Synthesis Three

Rachael Warmington                                                                                                                        Professor Lothian

English 985

Synthesis Three

24 June 2013

Representations of Female Histories in Queer Diasporic Texts and Film

In the introduction to Impossible Desires:  Queer Diasporas and South Asian Culture, Gayatri Gopinath states that “queer diasporic cultural forms and practices point to submerged histories of racist and colonialist violence that continue to resonate in the present and make themselves felt through bodily desire”(5).  She also argues that “it is through the queer diasporic body that these histories are brought into the present; it is also through the queer diasporic body that their legacies are imaginatively contested and transformed” (5).  The “queer racialized body becomes a historical archive for both individuals and communities, one that is excavated through the very act of desiring the racial Other” (3).  Unfortunately, many literary and film representations of queer diasporas are “narrativized through the bonds of relationally between men” that “invariably displaces and elides female diasporic subjects” (5).  Although these works bring queer diasporic histories into the present, they also erase female queer diasporic histories from the archive.  As Gopinath notes, there have been and continue to be exceptions.  After reading Gopinath’s introduction to Impossible Desires:  Queer Diasporas and South Asian Culture, I realized that Shamim Sarif’s 2007 film The World Unseen is one of the exceptions.  Not only does Sarif’s film include female histories of the diaspora, she also reimagines histories of safe spaces for racial others in hegemonic postcolonial societies.

The film takes place in Cape Town South Africa in 1952 under apartheid.  In the first scene an Indian women dressed in men’s clothing is fixing something outside of her diner when a policeman walks up to her and seems polite and cordial; however, the police officer then enters the diner where he finds black and mixed race patrons, who identify as colored, eating and his tone changes.  The officer warns the owner that they are in an Indian area and it is forbidden for black people to eat with white people.  Amina responds to the officer by stating that there are not any whites there accept for him.  The officer then harasses the patrons and asks for their papers.  One woman only has a travel pass and argues that she is colored not black. The officer’s partner comes in and threatens Amina.  He says that if they keep serving black people they will kill them all.  After the officers leave it is revealed that there was a white woman having tea but Jacob, Amina’s secret business partner, shielded her from the officer.  Jacob cannot not reveal that he is Amina’s Business partner because he is considered colored and is not permitted to have a partnership with her because she is Indian.   Sarif is addressing several issues in this first scene; the most import being a safe space.  In spite of the ramifications, Amina and Jacob welcome everyone into their diner, Amina and Jacob have a business partnership and Amina does not conform to the accepted role and attire of women.  Through their actions, they created a space that ruptures the local hegemonic structure.  Throughut the rest of the film, the police who enforce the hegemonic structure, take actions to destroy this safe place.
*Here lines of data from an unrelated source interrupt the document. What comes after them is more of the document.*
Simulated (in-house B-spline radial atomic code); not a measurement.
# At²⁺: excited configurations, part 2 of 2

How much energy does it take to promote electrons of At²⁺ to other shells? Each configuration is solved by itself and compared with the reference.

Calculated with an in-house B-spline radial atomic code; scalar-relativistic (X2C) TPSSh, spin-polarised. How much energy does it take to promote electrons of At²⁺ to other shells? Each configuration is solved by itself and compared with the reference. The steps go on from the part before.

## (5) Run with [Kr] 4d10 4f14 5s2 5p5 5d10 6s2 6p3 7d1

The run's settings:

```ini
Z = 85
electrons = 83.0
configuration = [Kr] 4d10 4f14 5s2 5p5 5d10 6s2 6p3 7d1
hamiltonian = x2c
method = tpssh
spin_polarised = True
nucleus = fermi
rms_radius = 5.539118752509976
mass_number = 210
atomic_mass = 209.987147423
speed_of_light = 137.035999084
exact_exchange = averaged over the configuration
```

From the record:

The next scene focuses on the heteronormative family structure of the married couple, Miriam and Omar.  The scene opens with the police driving by a house and then Sarif brings viewers inside this space.  The camera slowly zooms on a mother wearing traditional fifties clothing with a dish towel draped over her shoulder.  She is attending to and nurturing her children as they are getting ready for school.  The tone shifts again when the camera pans towards her husband who is agitated by their current living conditions and expresses that they need to get out of there especially since Miriam is expecting another child.  They are staying with Miriam’s sister and her husband who also have children that irritate Omar.  The way that the relationship is depicted in this scene alludes to tensions within the relationship.  Directly following this scene, Sarif demonstrates the lack of freedom Miriam and her sister have as married women with children.  The scene begins with Miriam on her hands and knees scrubbing the floor with a brush.  Her sister walks in and asks Miriam to get dressed because they are permitted to go to the diner.  Miriam’s sister says, “I cannot believe that they are letting us out of here” (Sarif).  Miriam smiles at this moment and gets up to change.  This is one of many moments in the film that reveal Miriam’s confinement in domestic space.  Miriam and her sister’s husbands are the authority within this hegemonic system that utilizes heteronormativity to maintain racial and class hierarchies.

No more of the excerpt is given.